Fair continuous election algorithm in a limited set of users

Question

I have an election method in mind, don't know if already exists but I think there must be.

It is used in a finite set of users and continuous. Every round, somebody is picked randomly depending on the probability.

Initially everybody starts with equal probability. But with every round, the selected user's re-election probability will decrease (but will still be available to be elected nonetheless).

If everything goes extremely fair and every user who has not been elected before is elected one after other, an then when everybody is elected once, the probabilities of them will be equal again.
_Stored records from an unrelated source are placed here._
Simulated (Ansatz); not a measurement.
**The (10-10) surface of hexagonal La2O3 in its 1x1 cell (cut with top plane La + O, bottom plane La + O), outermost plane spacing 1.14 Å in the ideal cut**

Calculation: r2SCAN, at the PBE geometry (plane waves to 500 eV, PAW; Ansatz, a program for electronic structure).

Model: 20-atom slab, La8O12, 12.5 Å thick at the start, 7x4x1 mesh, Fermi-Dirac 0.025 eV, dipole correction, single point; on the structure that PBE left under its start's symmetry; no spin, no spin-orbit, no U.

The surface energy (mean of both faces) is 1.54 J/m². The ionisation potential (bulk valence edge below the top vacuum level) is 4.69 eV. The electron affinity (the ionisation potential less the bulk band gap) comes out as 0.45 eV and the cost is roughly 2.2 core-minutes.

Example: John, Max & Sarah are 3 users.

Scenario1:

Initially: [ P(J)=%33, P(M)=%33, P(S)=%33 ] 

1st round, John is elected: [ P(J)=%10, P(M)=%45, P(S)=%45 ]

2nd round, Max is elected: [ P(J)=%5, P(M)=%5, P(S)=%90 ]

3rd round, Sarah is elected: [ P(J)=%33, P(M)=%33, P(S)=%33 ]

Scenario 2:

Initially: [ P(J)=%33, P(M)=%33, P(S)=%33 ] 

1st round, John is elected: [ P(J)=%10, P(M)=%45, P(S)=%45 ]

2nd round, John is elected again: [ P(J)=%2, P(M)=%49, P(S)=%49 ]

3rd round, Sarah is elected: [ P(J)=%5, P(M)=%85, P(S)=%10 ]

4th round, Max is elected: [ P(J)=%10, P(M)=%45, P(S)=%45 ]

The probability values above are not based on a strict constant, just given for better understanding the question.

The main idea, needs to be accomplished is to give a user fair election chance and still protecting the re-election chance(but smaller as his election count gets bigger)

Thanks in advance

Answer 1

I have never heard of a scheme like this (although I am not a poli-sci or voting specialist). Your idea is very cool though and prima facie appears to be fair. From a proabilistic viewpoint, you may want to run some Monte Carlo simulations of your scheme with different methods of updating selection probabilities. This will allow you to verify that the long-run fraction of times each person is chosen is in fact equal, as well as the recurrence time for each person.

If you are of a theoretical bent, then you may find this paper interesting.

Answer 2

Very interesting! So your idea is that everyone who was elected should have a reduced election probability compared to those who weren't elected. So here is an equation that gives you election probabilities which satisfy these requirements.

Suppose we have $i=1,2,\ldots, I$ candidates. There is one election every $t=1,2,\ldots$, where exactly one candidate is chosen. Define the indicator $e_{it}$, which is equal to 1 if candidate $i$ got elected at $t$, otherwise it is 0. The election probability of candidate $i$ at $t$ is now $$P_{it}=\frac{1+\sum_{x\neq i}\sum_{j=1}^{t-1} e_{xj}/(I-1)}{I+t-1}.$$ (The sum term in the numerator is the number of elections of all candidates but $i$. So if we sum this sum term over all candidates, then $\sum_i \sum_{x\neq i}\sum_{j=1}^{t-1} e_{xj}/(I-1)=t-1$, so the probabilities sum to 1.)

Intuitively, the more the other got elected, the higher is your probability to get elected.

Illustration: at $t=1$, we have $\sum_{x\neq i}\sum_{j=1}^{t-1} e_{xj}=0$, because nobody got elected yet, so $P_{i1}=1/I$, i.e., everybody has the same chance to get elected. At $t=1$, someone gets elected, so for the unelected at $t=2$ we have $$P_{i2}=\frac{1+1/(I-1)}{I+1}$$ and for the elected candidate we have $P_{i2}=\frac{1}{I+1}$, i.e., less.

Two nice features about this equation. First, everybody who has the same number of elections at $t$ has the same probability to get elected (what can be fairer?). Second, as you required, whoever has more election wins at $t$ has a lower probability to get elected at $t$.

The question is of course whether this can be applied? After all, people vote, and elections are not just decided by random draws. Do you plan to do this?